Many of the projects that I’ve been working on over the last 6 to 9 months have evolved to include more and more data integration. Specifically companies are looking to import more Google Analytics data into other systems to do various types of analysis.
Data integration is nothing new, companies have been doing it for a long time. I’ve written in the past about integrating Google Analytics with CRM data.
Other analytics vendors have been supporting this functionality for a while. But I think as more organizations move to Google Analytics they’re looking to get the same functionality as their other tools. Hence this uptick in data integration.
So I figured this would be a good time for a high-level overview of the most common way to integrate Google Analytics with a data warehouse.
What is a Data Warehouse?
In reality a data warehouse is just a big database that pulls from lots of different sources. A businesses would build a data warehouse to do more complex types of analysis. Other types of data you might find in a data warehouse is customer data, purchase history information or demographic information.

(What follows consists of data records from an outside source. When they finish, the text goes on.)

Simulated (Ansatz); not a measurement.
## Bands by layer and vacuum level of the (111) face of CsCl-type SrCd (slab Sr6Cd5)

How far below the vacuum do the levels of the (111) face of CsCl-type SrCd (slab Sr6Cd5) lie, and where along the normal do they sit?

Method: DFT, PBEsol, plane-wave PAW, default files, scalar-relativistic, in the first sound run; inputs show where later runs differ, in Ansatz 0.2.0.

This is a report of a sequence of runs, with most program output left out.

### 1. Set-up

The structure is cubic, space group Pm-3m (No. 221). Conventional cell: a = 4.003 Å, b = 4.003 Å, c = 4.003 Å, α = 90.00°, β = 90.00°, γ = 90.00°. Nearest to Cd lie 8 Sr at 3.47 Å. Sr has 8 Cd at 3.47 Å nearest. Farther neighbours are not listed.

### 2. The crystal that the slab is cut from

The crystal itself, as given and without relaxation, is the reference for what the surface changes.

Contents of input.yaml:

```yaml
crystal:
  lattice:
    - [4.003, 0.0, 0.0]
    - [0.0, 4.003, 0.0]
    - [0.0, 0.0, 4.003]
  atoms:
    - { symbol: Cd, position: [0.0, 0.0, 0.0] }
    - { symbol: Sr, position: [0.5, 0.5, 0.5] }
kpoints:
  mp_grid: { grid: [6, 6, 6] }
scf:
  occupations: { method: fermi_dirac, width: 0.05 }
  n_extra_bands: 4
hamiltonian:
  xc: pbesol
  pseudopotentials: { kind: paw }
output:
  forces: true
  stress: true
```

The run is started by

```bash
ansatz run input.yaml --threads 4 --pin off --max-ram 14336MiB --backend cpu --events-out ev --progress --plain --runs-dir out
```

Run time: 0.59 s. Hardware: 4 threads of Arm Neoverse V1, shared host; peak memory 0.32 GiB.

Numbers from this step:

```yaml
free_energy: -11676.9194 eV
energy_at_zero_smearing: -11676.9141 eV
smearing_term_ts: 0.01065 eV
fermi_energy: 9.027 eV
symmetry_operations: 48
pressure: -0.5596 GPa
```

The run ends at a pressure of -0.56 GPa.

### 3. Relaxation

When all of this data is put together you can do some interesting types of analysis. For example, you can do better analysis about online behavior and offline conversion. Or tie long-term purchase history to online behavior.
Another benefit of building a data warehouse is the ability to create very custom marketing segments. Adding information about conversion behavior and marketing activities can help augment historical sales data and create new marketing programs.
Gary Angel wrote a great post on some of the reason why you would want to build a data warehouse. Avinash Kaushik also wrote an interesting counter-point, why you might not want to build a data warehouse.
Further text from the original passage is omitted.